An old saying describes the perfect conditions for taking action: "The right timing, favorable terrain and a meeting of minds." This sums up how Charoen Pokphand Group came to form a strategic alliance with Itochu.
In January 2013, CP Group decided to acquire about 15.6% of the shares in Chinese financial group Ping An Insurance Group. We were looking to bolster our financial services business, which was something of a weak point in group operations.
At around this time, the manager in charge of our China operations said to me, "There is someone I would like you to meet." The person in question was Masahiro Okafuji, president of Itochu.
At a time when most Japanese trading houses were giving up their textile businesses, I was struck by how Mr. Okafuji had managed to increase profits at his company's textile operations by fivefold. However, CP Group didn't have any significant dealings with Itochu, so a meeting did not materialize for some time.

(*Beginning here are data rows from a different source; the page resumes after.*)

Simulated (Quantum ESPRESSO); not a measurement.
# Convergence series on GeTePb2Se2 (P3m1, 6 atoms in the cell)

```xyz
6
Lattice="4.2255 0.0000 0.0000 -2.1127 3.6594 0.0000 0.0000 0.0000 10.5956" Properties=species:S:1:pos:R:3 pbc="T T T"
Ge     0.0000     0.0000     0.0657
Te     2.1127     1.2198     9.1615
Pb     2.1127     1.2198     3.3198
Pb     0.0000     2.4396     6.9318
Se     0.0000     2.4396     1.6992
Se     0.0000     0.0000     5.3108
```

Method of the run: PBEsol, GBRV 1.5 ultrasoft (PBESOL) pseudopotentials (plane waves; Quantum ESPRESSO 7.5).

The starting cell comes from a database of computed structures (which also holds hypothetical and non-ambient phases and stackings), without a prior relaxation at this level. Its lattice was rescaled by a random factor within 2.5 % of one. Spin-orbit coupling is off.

Half a year later, the situation changed thanks to strong efforts on our part. In mid-October, I flew to Tokyo on a private jet to attend a luncheon meeting with Itochu executives. The instant I shook hands with Mr. Okafuji, I knew he was a person I could do business with. I immediately made an offer: "We would like to own about 10% of Itochu's stock."
His reply impressed me deeply. "We'll consider your proposal if Itochu, too, can invest in your group, so we can firmly join hands." I had been acquainted with top executives at Japanese trading houses for many years, but none of them had been able to talk business from the start like that.
Our alliance took shape in July 2014, with CP Group taking a 4.9% stake in Itochu and Itochu taking a 25% interest in CP Pokphand, a Hong Kong company in CP Group.
A monumental deal
More cross-border capital tie-ups were on the horizon. The Japanese market was largely saturated, and there was little room for consumer spending to grow. To tap markets in China and the Association of Southeast Asian Nations, we proposed that CP and Itochu jointly invest in Citic Group, one of China's largest state-owned conglomerates. Citic was founded as a national investment vehicle in 1979 as part of the economic reforms of paramount leader Deng Xiaoping.
In addition to a penetrating intellect, Mr. Okafuji also had the ability to get things done when it came to initiating reforms and creating new businesses. Still, investing in Citic would involve not only an enormous sum of money -- more than $10 billion -- it would also require special approval from the Chinese government.
Citic Chairman Chang Zhenming embarked on the job of persuading the Chinese government to sanction the deal. To do this, he touted our long-standing ties with the country: CP Group had been the first foreign company to enter China after it opened up its economy, and Itochu had been trading with China even before the country restored diplomatic relations with Japan in 1972.
In January 2015, CP Group and Itochu announced they would pay a total of $10.4 billion to acquire a 20% stake in Citic, splitting the investment equally between them. This capital alliance, involving three of the biggest companies in Asia, sent shockwaves throughout the region.
The three partners have their own areas of strength. Itochu has global logistics and distribution channels, and excels on the personnel front. CP Group is one of the largest corporate groups in Southeast Asia, with distribution and retail businesses stretching from the farm to the dinner table, as well as a wealth of connections within the overseas Chinese community. And Citic is one of China's largest conglomerates, with operations covering both financial and industrial sectors and a business network stretching across the whole of China.
Combining the management resources and networks of these three companies creates an alliance of strong players. Focusing on the global market, we will be able to create a still greater business foundation.
Dhanin Chearavanont is chairman of the Charoen Pokphand Group.